China media: Missing Malaysian jet
Media in China urge South East Asian nations to step up their rescue efforts to find the missing Malaysia Airlines jet.
Beijing-bound flight MH370 vanished on Saturday shortly after it left Kuala Lumpur. There were 239 people on board
Departing from its usual critical tone, an editorial in the Global Times Chinese edition reflects on the "risks of life" and calls for countries to place "humanitarianism" on top of "geopolitical interests".
"Discrepancies and frictions fill the whole world, but this incident strongly impresses on us that mankind has a common enemy, it is a force that engulfs lives… They are natural calamities or man-made disasters," says the daily.
Commenting on the multinational search effort in the South China Sea, Yin Zhuo, an expert from the People's Liberation Army Navy, says that with "co-operation in humanitarian actions, the enmity between countries on the South China Sea dispute will slowly decrease", the China Youth Daily reports.

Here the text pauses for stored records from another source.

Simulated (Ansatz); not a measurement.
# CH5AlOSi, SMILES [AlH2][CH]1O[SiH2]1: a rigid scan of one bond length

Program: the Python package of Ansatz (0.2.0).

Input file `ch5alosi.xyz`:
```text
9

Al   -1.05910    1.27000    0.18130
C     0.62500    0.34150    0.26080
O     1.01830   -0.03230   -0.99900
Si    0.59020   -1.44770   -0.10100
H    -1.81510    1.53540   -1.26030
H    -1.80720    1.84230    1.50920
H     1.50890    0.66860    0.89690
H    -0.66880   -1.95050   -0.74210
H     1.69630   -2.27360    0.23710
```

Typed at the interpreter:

Mr Yin further suggests China should build airports and ports in the disputed region to swiftly respond to marine and air accidents.
China, the Philippines, Brunei, Malaysia, Vietnam and Taiwan all have separate claims of sovereignty over different group of islands, reefs and shoals in the region.
A commentary on Global Times Chinese edition praises Vietnam for taking a proactive approach to the search effort.
"Despite criticisms that the Vietnam rescue operation has been proven wrong for their findings, their effort is commendable," it says.
The commentary calls for greater collaboration between the two countries to create a "peaceful and stable situation in the South China Sea region".
"There are territorial disputes between China and Vietnam, but Vietnam has allowed Chinese vessels to enter their waters for the rescue operation… Both countries could use this as an opportunity to broaden consensus and co-operation," it adds.'Chaotic' response
Meanwhile, press continue to express unhappiness over the response of Malaysia Airlines to the "tragic incident".
Describing Malaysia Airlines' handling of the crisis as "chaotic" and "confused", the 21st Century Business Herald says it is "unrealistic" to rely on the airline for further information.
"The most immediate task is to establish a transnational aviation safety co-operation mechanism… to prevent an information blind spot and to lower the possibility of such rare incident from happening in future," it says.
Echoing a similar sentiment, a commentary on the Legal Daily criticises the lax security at Kuala Lumpur International Airport following news that two passengers boarded the plane with fake passports.
"Do the security checks of this airport meet the aviation safety level?... The fake passport incident is a warning that countries should have better communication and sharing of passport and international travel information," it says.
Still on the news of the missing plane, local media are reporting that China has poured in "massive" resources, including deployment of 10 high-resolution satellites to locate the missing flight.
The Southern Metropolis Daily says the navy has dispatched four warships to the South China Sea, the largest rescue fleet deployed "in history".
The Beijing Times praises the government's effort and says that from the dispatch of the search team to promptly responding to the needs of the affected families, the government has given hope to the people.
"The big country has made its promises, they are not empty promises. Everyone in China and in everyone in the world could see the effort of the Chinese government," it says.
And finally, some media outlets are expressing concerns over rumours and inaccurate reports that are surfacing on the internet.
A commentary in the Guangming Daily urges netizens to stop spreading unverified information that might cause unnecessary anxiety to the affected family members.
The Southern Metropolis Daily calls for more responsible reporting from the media, as "being authoritative is more precious than being speedy".